Khouloud Sukkariyeh and Nidal Darwish, two seemingly ordinary people in love, became overnight the poster children for the fight to legalize civil marriage in Lebanon, an uphill fight the positive outcome of which is still far from assured.
Travel agencies, the clergy and even the municipalities of Nicosia and Larnaca can feel safe knowing that Lebanese of different religious denominations, persons of limited financial means and agnostics and atheists will still need to take the 40-minute flight to Cyprus (or alternatively the slightly longer flight to Turkey) to get married in a civil ceremony.

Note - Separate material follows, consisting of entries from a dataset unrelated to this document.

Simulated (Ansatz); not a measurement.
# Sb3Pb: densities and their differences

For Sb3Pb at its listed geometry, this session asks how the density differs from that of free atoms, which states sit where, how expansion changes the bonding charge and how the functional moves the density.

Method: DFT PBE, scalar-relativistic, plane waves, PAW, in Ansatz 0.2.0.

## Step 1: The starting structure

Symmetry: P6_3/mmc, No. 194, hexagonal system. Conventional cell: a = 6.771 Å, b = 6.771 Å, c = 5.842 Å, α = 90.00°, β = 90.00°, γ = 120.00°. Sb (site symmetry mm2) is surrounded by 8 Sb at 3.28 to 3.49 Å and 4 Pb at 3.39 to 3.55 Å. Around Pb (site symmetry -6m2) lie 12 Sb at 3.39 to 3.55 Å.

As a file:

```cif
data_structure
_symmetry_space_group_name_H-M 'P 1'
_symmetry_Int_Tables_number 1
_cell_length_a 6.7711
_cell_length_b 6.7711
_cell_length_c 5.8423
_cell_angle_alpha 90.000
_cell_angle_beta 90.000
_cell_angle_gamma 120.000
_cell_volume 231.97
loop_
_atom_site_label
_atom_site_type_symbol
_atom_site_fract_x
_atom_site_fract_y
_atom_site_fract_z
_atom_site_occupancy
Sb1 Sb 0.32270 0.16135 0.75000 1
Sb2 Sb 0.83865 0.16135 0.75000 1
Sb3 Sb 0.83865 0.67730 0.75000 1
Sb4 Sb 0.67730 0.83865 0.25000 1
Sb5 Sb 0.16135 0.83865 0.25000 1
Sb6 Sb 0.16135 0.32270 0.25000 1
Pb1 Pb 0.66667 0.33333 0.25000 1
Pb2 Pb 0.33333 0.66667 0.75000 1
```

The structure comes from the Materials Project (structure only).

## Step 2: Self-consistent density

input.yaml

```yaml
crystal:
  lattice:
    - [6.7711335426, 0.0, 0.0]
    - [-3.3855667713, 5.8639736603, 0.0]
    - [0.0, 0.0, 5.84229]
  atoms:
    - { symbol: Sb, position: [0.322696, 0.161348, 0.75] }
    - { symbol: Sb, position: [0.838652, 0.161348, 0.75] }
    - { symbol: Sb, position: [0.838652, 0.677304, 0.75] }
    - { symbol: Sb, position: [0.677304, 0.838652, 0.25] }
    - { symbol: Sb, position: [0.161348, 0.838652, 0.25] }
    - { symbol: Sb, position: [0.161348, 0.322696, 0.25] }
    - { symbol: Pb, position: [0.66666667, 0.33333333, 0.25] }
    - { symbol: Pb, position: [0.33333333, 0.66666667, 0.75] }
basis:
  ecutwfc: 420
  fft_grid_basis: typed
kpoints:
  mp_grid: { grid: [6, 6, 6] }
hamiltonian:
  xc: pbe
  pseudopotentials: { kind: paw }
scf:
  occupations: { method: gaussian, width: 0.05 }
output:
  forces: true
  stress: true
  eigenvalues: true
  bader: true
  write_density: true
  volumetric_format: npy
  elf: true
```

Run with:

However, if well leveraged, what Sukkariyeh and Darwish were able to do has far-reaching ramifications that can have greater impact than finding a legal loophole that can easily be shut. To their credit, Sukkariyeh and Darwish succeeded in publicizing their case and in placing the issue on center stage, aided considerably by a social media frenzy that gave the topic momentum and forced the leaders of the country, whether political or religious, to take a stand on it.
Yet, the challenge going forward is to sustain that momentum and not allow the issue to wither away and again be relegated to the ranks of a taboo or non-issue — as was the case when late President Hrawi brought it up in the 1990s. This is especially true considering that the political circumstances that helped propel the topic to the forefront, by turning it into a matter of political bickering, are arguably temporary.
Keeping the pressure on will thus require rethinking the approach to the issue from a more strategic perspective, particularly that any social media campaign, in the context of Lebanon, has its limitations, whether in terms of mobilizing a critical mass of supporters, influencing policymaking or avoiding seemingly preaching to the converted.
In fact, what has hampered efforts to really push through the agenda of separating church from state, or at least giving individuals the freedom to choose whether to be married in front of a clergyman or a notary, is the fact that the issue of civil marriage is still very much “elitist” and of concern to only a few, whereby it is discussed and debated among a handful of intellectuals or social activists and most Lebanese do not feel concerned about it.
This is mainly because the discourse around civil marriage has been process-driven rather than being benefit-centric. Instead of focusing on the social, cultural, economic and even political benefits of allowing civil marriage, all the talk has been on how it would lead to numerous complications on areas such as inheritance, for instance, while concurrently shrinking the role (and some might say control) of religious institutions in the daily lives of citizens. Irrespective of whether the latter is true or desirable, it remains that the majority of Lebanese, out of religious fervor, cynicism, perceptions of the existence of more pressing priorities or demographic concerns and existential fears, continue to be neutral at best to the idea of legalizing civil marriage.
Accordingly, if the proponents of civil marriage in Lebanon are to translate their recent breakthrough into an actual change in legislation, their focus should be on convincing their fellow countrymen of the benefits of such an option of marriage, prior to getting politicians on board. Any attempt to circumvent the need to build a popular base of support for the topic would surely lead to failure, as politicians would only endorse the issue if it is seen as enjoying significant public legitimacy and thus the “quintessential” political/electoral trade-off between having the support of constituents and that of the clergy is favorably tipped to the former.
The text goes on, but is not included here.